Ross Wilkers


Booz Allen lands Digital Soldier opportunity with open concept

Booz Allen Hamilton wants its Digital Soldier offering to, among many other things, help soldiers obtain information they can act on and support them with human performance functions like monitoring their health and fitness.

However, there is one twist to Digital Soldier that Booz Allen is emphasizing in line with its vision of not just being a leading technology integrator but giving the military both a vision and a road-map to get the latest tools.

The twist lies in the word “its” right in the opening paragraph of this story. Digital Soldier is not designed as a proprietary offering, Booz Allen executives say, but one based on an open architecture that incorporates multiple technologies from other companies into a bundled solution intended as easier to update quickly.

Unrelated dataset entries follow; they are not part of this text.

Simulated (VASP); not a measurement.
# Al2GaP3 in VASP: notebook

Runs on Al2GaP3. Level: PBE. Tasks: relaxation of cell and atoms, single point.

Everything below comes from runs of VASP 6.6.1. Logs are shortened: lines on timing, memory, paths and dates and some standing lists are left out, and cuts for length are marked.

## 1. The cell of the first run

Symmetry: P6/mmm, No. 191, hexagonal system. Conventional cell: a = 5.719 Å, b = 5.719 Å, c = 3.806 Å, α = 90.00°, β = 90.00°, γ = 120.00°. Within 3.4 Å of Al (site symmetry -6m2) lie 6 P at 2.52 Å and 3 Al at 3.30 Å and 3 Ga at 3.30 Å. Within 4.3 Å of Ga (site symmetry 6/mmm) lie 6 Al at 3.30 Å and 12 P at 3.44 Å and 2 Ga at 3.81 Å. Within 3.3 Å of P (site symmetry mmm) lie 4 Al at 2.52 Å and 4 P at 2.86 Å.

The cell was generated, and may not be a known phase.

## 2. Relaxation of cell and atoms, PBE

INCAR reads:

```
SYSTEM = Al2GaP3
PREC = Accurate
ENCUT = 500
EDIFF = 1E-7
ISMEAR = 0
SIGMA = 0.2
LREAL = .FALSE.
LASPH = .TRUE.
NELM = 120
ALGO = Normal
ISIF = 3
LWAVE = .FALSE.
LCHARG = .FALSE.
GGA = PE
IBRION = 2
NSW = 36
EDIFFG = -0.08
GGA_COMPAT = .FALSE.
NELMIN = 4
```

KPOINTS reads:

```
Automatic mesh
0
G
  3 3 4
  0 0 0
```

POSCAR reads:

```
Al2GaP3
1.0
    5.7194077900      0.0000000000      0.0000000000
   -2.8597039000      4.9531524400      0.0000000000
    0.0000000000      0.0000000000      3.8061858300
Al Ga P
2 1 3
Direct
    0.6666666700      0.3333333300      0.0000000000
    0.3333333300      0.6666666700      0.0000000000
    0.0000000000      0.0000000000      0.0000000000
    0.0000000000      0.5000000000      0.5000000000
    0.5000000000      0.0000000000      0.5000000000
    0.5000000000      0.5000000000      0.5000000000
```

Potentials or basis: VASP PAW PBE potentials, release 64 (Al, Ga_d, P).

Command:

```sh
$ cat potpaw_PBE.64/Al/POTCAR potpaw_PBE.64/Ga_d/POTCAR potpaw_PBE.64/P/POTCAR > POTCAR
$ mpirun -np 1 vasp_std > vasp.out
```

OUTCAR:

“What we want to be able to do is create an architecture in such a way that the government is not locked down in any proprietary hardware or proprietary interfaces,” Booz Allen Vice President Joel Dillon told me at the Association for the U.S. Army annual conference in Washington, D.C.

“We believe the government should own the architecture,” Dillon said. “We are not tied to any type of hardware.”

At its heart, Digital Soldier is intended to help soldiers train as they fight using augmented, virtual and mixed reality applications. The goal is to use technology in creating a realistic scenario to help manage soldier performance in many types of missions, particularly in high-stress situations.

One sign that Booz Allen’s approach is resonating was announced Monday, when the firm said it booked a five-year, $561 million task order to help the Army and other federal agencies deploy a human performance management system like what many professional sports teams use for their athletes.

Digital Soldier is certainly one facet of how human performance is becoming increasingly driven by data in order to gain insights into how humans carry out their missions.

“An infantryman or infantrywoman is going to have all this technology on them, so their actual physical and cognitive performance is critical to the success of all the technology,” Dillon said. “We can gather information about performance either during training or mission rehearsal, we can analyze that data and determine what are the best ways to create a holistic model for soldier performance.”

Back to the thread about where the technologies come from to make up Digital Soldier, which also goes back to the broader theme of tech scouting that integrators and other government services companies like Booz Allen have embraced to varying degrees and with different approaches.

“We are creating an environment where nontraditional defense contractors can bring in their emerging tech and the small businesses that typically don’t work for (the Defense Department), and we are able to be that liaison and help bring that tech to the soldier directly,” Booz Allen Principal Stephanie Boone-Shaw said in that same interview.

As Boone-Shaw also pointed out, the company has stood up six innovation centers across the country in locations such as San Francisco in Silicon Valley and Austin, Texas, within the proximity of Army Futures Command. That network of centers is key in Booz Allen’s efforts to reach out and partner with that group of nontraditional companies.

That constant dialogue and act of acquiring knowledge of what technologies are out there is also key given that Army leaders often do not have the time to do the scouting themselves. Thus enter Booz Allen and other firms like it to help scout for the Army.

“They are very familiar with small businesses and industry and academia they work with today, but they want access to what they don’t know about,” Boone-Shaw said.